Finally, the mentor programme for the conference scholars was deeply valuable for my own intellectual understanding of research for international development. Informal conversation with my mentor, Robyn Johnston (ACIAR), allowed me to explore questions about the nature of development research and how to ethically and efficiently deliver development programmes. This opportunity meant I could explore assumptions in my work with an expert in my field. This will make my work stronger in the future.
I am very lucky to have been given the opportunity to attend this conference and I would like to thank the Crawford Fund, RAID and the scholar funders.
Joseph Vile, Murray-Darling Basin Authority
Mentor: James Quilty, International Rice Research Institute
The Crawford Fund Chair John Anderson began the conference with an impassioned and timely defence of foreign aid. This was in the context of severe drought in NSW and Queensland, with suggestions that foreign aid funding be diverted to Australian farmers suffering severe drought in New South Wales and Queensland. I grew up during the ‘millennium drought’ on my family’s sheep and wheat farm in NSW. Since then I have worked alongside smallholder rice farmers in Vietnam and kava farmers in Fiji. So, this is a debate I am deeply connected to. The ‘Australia first’ and ‘buy local’ sentiment is understandable, but it can lead to the demonisation of foreign farmers. There are many long-term benefits of agricultural aid programs and partnerships, some of which return to Australia in the form of new crop varieties, improved farming techniques for semi-arid areas, international university enrolments, and ‘soft power’ influence. These benefits were echoed by ACIAR CEO Andrew Campbell at the conference and show that agriculture is a star performer within our decreasing aid budget. Could this different and more positive slant on ‘boomerang aid’ be a way we can bring the Australian public along on the foreign aid journey?

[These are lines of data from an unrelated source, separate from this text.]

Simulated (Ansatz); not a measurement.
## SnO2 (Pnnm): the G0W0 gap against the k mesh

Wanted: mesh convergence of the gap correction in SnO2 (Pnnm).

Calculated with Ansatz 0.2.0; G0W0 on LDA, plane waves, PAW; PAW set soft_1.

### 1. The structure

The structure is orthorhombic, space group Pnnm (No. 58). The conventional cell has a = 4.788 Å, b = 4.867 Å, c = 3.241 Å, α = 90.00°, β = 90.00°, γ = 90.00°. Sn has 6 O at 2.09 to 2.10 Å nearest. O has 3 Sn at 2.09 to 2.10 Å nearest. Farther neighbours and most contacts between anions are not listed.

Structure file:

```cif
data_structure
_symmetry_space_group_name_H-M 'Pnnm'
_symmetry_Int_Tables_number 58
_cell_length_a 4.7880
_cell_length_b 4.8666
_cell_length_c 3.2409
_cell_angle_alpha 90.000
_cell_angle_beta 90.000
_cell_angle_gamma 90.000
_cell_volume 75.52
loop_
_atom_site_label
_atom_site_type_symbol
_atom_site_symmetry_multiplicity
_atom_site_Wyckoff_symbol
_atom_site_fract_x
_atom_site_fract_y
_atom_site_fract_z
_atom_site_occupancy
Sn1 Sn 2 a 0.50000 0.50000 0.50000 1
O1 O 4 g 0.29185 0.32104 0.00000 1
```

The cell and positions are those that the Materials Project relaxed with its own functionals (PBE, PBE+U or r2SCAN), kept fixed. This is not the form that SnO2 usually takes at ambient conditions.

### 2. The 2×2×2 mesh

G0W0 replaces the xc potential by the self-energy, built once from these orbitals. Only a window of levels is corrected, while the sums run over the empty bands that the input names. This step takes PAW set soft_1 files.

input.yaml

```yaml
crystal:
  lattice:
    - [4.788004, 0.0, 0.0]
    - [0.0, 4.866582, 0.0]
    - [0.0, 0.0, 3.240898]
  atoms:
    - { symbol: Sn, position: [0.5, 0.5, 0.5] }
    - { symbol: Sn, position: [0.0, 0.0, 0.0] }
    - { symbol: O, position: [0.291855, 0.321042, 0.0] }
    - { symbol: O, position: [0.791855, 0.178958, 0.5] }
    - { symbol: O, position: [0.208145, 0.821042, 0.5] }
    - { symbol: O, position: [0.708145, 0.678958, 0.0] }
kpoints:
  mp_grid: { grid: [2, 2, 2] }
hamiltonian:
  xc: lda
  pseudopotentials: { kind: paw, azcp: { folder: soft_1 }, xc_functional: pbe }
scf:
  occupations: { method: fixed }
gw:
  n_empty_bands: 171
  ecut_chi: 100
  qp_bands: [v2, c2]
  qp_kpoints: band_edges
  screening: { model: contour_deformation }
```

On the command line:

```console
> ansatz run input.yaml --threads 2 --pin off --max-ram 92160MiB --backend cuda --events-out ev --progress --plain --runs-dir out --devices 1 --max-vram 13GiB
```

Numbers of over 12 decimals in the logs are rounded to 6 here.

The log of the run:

Professor Robyn Alders highlighted the challenges that women face in getting involved in international agricultural work. Looking around the Crawford Conference, it was obvious that there were more men in attendance. I found it really encouraging and also important to see so many young women in the Scholars group. They were able to get first-hand advice from Professor Alders about entering the industry. Professor Alders also explained that the increasing prevalence of pornography and accessibility across the world via smart phones is contributing to young, independent women being viewed in a certain way when they enter communities. This is a new challenge and was not an issue when Robyn was starting her career. Why am I writing about this as a man? Because I have a role to ensure women have the same opportunity as me to be involved. In addition to this, almost half of farmers worldwide are women, and many of them take chief responsibility for their family’s nutrition. We need more women involved in the research, policy development, project design and extension that will help lift their sustainability, productivity and health. We cannot do this with only men in the driver’s seat.
The conference scholars’ days were incredibly valuable to me. As a young scholar I was matched with James Quilty, a senior researcher from the International Rice Research Institute who has 7 years’ experience working at their headquarters in the Philippines. James shared valuable experiences of his journey through IT to agricultural research, then to management. He also asked the big questions that a mentor should – ‘where do you want to take your career?’, ‘where does a Masters or a PhD fit into this?’, and perhaps most importantly, ‘what excites you?’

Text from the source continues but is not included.